When the Rail Baltica is complete, passengers will be ferried from the Estonian capital Tallinn, south to Warsaw, Poland, with another line terminating in Vilnius, Lithuania.
It will constitute a significant upgrade to rail infrastructure in the region and has the potential to bring about marked economic benefits.
However, the route from Tallinn to Warsaw and Vilnius is just the day time route. For passengers boarding the night train, they can travel further to the German capital Berlin and Austrian capital Vienna.
Freight can travel on the line further still. Starting in the Finnish city of Helsinki, goods will skip Tallinn before tracking the same line as the day time and night trains. However, the frieght trains will be able to travel to Rotterdam in the west, to Duisburg in Germany, and to Milan in the south.
Despite being dubbed the “project of the century” of the century by Lithuania’s transport minister, the line has run massively over budget and construction is behind.

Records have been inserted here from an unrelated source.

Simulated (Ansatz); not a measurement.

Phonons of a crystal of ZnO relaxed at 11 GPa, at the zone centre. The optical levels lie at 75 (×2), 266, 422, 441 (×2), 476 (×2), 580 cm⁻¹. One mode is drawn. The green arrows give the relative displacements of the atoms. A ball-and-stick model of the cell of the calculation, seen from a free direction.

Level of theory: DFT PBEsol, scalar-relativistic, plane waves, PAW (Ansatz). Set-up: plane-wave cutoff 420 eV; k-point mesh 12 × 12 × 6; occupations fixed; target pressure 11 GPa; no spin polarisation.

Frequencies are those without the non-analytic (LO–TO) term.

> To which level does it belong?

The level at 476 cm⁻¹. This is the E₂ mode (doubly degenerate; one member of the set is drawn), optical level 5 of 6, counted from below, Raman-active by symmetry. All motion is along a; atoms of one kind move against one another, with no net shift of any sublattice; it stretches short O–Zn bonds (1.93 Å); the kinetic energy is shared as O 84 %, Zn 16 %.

The country’s Deputy Transport Minister Loreta Maskaliovienė told a parliamentary Audit Committee in July: “The biggest progress has been achieved on the second section of the line between Panevėžys and Kaunas: two stages, 30 kilometres of real construction.
“Construction between Kaunas and Panevėžys is well underway. Next year, construction should start on the 115th kilometre from Kaunas towards Panevėžys.
“The columns of the Neris Bridge and their foundations are being cast. The main, most complex elements of the structure – the viaducts – are being cast and erected. The construction of track bed is well underway.”
Despite the positive spin, between 2017 and 2023 the cost of the project has quadrupled.
Marius Narmontas, head of the Lithuanian branch of the joint Baltic company RB Rail, said, according to Lithuanian National Radio and Television (LRT): “Our consultants, the Boston Consulting Group, told us that the 2017 figure of 5.8 billion euros was already 40-percent off the mark at the time.”